The SURVEYLOGISTIC Procedure

Model Specification

Response Level Ordering

Response level ordering is important because, by default, PROC SURVEYLOGISTIC models the probabilities of response levels with lower Ordered Values. Ordered Values, displayed in the "Response Profile" table, are assigned to response levels in ascending sorted order. That is, the lowest response level is assigned Ordered Value 1, the next lowest is assigned Ordered Value 2, and so on. For example, if your response variable Y takes values in $\{ 1,\ldots ,D+1\} $, then the functions of the response probabilities modeled with the cumulative model are

\[ \mbox{logit}(\Pr (Y\le i | \mb{x})), i=1,\ldots ,D \]

and for the generalized logit model they are

\[ \log \left(\frac{\Pr (Y=i | \mb{x})}{\Pr (Y=D+1 | \mb{x})}\right), i=1,\ldots ,D \]

where the highest Ordered Value $Y=D+1$ is the reference level. You can change these default functions by specifying the EVENT= , REF= , DESCENDING , or ORDER= response variable options in the MODEL statement.

For binary response data with event and nonevent categories, the procedure models the function

\[ \mbox{logit}(p) = \log \left(\frac{p}{1-p}\right) \]

where p is the probability of the response level assigned to Ordered Value 1 in the "Response Profiles" table. Since

\[ \mbox{logit}(p) = -\mbox{logit}(1-p) \]

the effect of reversing the order of the two response levels is to change the signs of $\alpha $ and $\bbeta $ in the model $\mbox{logit}(p) = \alpha + \mb{x}\bbeta $.
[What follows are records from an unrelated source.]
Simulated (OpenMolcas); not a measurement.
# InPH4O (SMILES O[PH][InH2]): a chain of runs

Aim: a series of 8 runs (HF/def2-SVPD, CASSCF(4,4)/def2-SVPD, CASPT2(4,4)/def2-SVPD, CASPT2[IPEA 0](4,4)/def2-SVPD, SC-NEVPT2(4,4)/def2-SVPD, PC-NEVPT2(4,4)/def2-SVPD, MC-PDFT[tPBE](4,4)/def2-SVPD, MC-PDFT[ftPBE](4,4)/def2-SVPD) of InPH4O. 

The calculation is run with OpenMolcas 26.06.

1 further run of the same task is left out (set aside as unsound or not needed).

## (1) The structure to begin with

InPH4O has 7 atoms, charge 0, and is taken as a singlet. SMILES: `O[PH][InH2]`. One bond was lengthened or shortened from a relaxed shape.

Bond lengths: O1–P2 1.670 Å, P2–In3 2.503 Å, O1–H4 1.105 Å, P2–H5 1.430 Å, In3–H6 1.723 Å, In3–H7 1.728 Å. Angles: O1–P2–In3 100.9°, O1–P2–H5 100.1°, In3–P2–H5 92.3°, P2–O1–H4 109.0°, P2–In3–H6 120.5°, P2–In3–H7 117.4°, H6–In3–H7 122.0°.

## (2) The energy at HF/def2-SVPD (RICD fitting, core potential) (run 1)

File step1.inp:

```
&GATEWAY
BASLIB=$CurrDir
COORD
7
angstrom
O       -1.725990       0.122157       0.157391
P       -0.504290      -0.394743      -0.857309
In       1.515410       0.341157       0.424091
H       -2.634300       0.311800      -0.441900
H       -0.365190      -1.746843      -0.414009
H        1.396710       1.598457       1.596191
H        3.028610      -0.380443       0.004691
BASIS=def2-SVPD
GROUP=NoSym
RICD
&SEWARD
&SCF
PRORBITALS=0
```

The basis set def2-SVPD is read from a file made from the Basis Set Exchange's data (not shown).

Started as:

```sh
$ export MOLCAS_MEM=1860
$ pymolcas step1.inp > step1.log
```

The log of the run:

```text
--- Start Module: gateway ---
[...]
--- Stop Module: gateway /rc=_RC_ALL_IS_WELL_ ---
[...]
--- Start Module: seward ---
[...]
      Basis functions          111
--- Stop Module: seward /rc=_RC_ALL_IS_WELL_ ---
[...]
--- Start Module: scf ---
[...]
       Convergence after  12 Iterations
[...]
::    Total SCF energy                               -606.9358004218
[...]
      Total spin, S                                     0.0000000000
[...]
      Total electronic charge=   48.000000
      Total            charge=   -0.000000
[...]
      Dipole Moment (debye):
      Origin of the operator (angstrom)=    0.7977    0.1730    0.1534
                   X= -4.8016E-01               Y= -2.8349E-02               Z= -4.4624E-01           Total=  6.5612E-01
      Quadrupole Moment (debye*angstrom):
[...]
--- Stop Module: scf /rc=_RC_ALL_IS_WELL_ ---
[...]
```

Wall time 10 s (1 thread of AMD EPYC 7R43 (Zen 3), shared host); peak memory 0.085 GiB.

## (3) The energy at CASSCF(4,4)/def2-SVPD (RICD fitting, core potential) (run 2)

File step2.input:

If your event category has a higher Ordered Value than the nonevent category, the procedure models the nonevent probability. You can use response variable options to model the event probability. For example, suppose the binary response variable Y takes the values 1 and 0 for event and nonevent, respectively, and Exposure is the explanatory variable. By default, the procedure assigns Ordered Value 1 to response level Y=0, and Ordered Value 2 to response level Y=1. Therefore, the procedure models the probability of the nonevent (Ordered Value=1) category. To model the event probability, you can do the following:

  • Explicitly state which response level is to be modeled by using the response variable option EVENT= in the MODEL statement:

    model Y(event='1') = Exposure;
    
  • Specify the response variable option DESCENDING in the MODEL statement:

    model Y(descending)=Exposure;
    
  • Specify the response variable option REF= in the MODEL statement as the nonevent category for the response variable. This option is most useful when you are fitting a generalized logit model.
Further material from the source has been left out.